The 155 properties BUILD is acquiring from the city, for about $1 million, are all in those six square blocks. Tamara Jones-Douglas, 27, plans to buy one of those new homes. A lifelong resident of Oliver, she has watched the neighborhood deteriorate.
"People were doing drugs and shooting up in those [vacant] houses," she said. "If you live on a block where all the houses are empty, you're going to have people who throw their trash on the street. No one else cares how it looks. Why should they?"
But now Jones-Douglas, who works at the Cherry Hill branch of the Enoch Pratt Free Library and is studying at Coppin State University to be a teacher, says it's a "blessing" so much money will be invested in her neighborhood. She's never wanted to live anywhere else.

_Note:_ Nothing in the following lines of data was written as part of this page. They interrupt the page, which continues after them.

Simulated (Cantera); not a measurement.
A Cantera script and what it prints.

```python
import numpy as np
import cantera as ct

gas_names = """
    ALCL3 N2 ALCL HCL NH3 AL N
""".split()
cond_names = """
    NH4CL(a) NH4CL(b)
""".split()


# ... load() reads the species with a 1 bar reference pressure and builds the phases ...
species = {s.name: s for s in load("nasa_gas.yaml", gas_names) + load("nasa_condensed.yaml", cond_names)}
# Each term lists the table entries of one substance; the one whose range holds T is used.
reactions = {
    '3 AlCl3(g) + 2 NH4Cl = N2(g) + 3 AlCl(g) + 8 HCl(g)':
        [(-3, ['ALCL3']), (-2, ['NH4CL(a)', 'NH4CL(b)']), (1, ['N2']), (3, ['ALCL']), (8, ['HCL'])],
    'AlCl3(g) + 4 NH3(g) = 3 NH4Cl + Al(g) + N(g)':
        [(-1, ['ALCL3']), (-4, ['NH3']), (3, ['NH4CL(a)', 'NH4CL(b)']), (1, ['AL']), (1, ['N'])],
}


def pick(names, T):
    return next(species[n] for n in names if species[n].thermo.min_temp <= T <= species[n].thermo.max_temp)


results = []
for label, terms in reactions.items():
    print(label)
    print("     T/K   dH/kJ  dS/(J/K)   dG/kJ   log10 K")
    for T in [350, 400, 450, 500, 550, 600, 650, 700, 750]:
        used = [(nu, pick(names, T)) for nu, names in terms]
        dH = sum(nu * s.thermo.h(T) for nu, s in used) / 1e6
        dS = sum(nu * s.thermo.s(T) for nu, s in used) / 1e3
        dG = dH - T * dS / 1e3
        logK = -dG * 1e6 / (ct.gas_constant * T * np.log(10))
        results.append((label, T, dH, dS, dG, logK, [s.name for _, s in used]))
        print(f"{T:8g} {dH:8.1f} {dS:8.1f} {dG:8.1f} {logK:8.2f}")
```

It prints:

"It's my neighborhood," she said. "I'm not going to let anybody run me from where I live."
Experts say there's a sizable market for quality homes in Oliver, a neighborhood of tree-lined streets and historic churches. The nearby $1.8 billion EBDI development will add up to 8,000 new jobs, as well as commercial space and 2,200 residential units.
"We're putting in place a plan, but more importantly, a sense of a positive future that is encouraging others to invest around us," said Jack Shannon, president and CEO of EBDI. He says the renewal of neighborhoods around his project is critical to its success.
About 70 percent of the homes that EBDI acquired for its 88-acre campus were vacant - a blight that poses health and safety problems but also tears at the fabric of a community.
"Blight not only ravages neighborhoods, it ravages the spirits of people," said Bishop Douglas I. Miles of the Koinonia Baptist Church. Miles, who lives in Rosedale, is now among many who are considering returning to East Baltimore after moving to the suburbs.
"It's tens of thousands of people who would like to live in or near Oliver," said Sean Closkey, president of TRF Development Partners, which is handling the financing for the BUILD project. "The problem isn't demand. A part of the problem is supply. People are living in the best units that are available."
TRF, a nonprofit organization, specializes in finding financing for projects in neighborhoods that for-profit developers won't touch. In East Baltimore - where 7,000 of the 16,500 properties are vacant - TRF is also working on acquiring land and abandoned homes for BUILD.
"We've ceded that part of the landscape to charity and said the only time you do something here is if you want to feel good about helping the poor," Closkey said, summarizing the view of developers. "Well, that doesn't really help the poor. There's dignity in buying something, and you respect the dignity of the person by saying, 'I'm going to treat you like everybody else.'"
The effort to rebuild Oliver gained momentum after a 2002 firebombing killed seven members of the Dawson family, who had fought drug dealers in the area. The city committed to tearing down more vacant homes, and church congregations raised more than $1 million to acquire properties and make good use of them.
But it's a sign of the slow march of progress that it's taken five years for BUILD to assemble the properties and begin construction. Andrew Frank, deputy mayor of Baltimore, said the city is working to streamline that process, so neighborhoods can more quickly gain control of vacant houses and turn then around.
"Throughout the city, a key of any development strategy is to control the vacant properties and assemble them and put them in the hands of people like TRF and BUILD, and to do that sooner rather than later," Frank said.
Dixon's announcement of the property transfer will come at BUILD's 30th anniversary celebration today at Memorial Baptist. During those years, BUILD has created hundreds of affordable homes and a network of after-school programs. But members describe the Oliver project as its most significant work.
"We don't build homes. We help to build communities," said English, the BUILD organizer, as he surveyed Oliver on Friday. "For the last 30 years, we've tilled the soil. Now we're going to plant the seeds."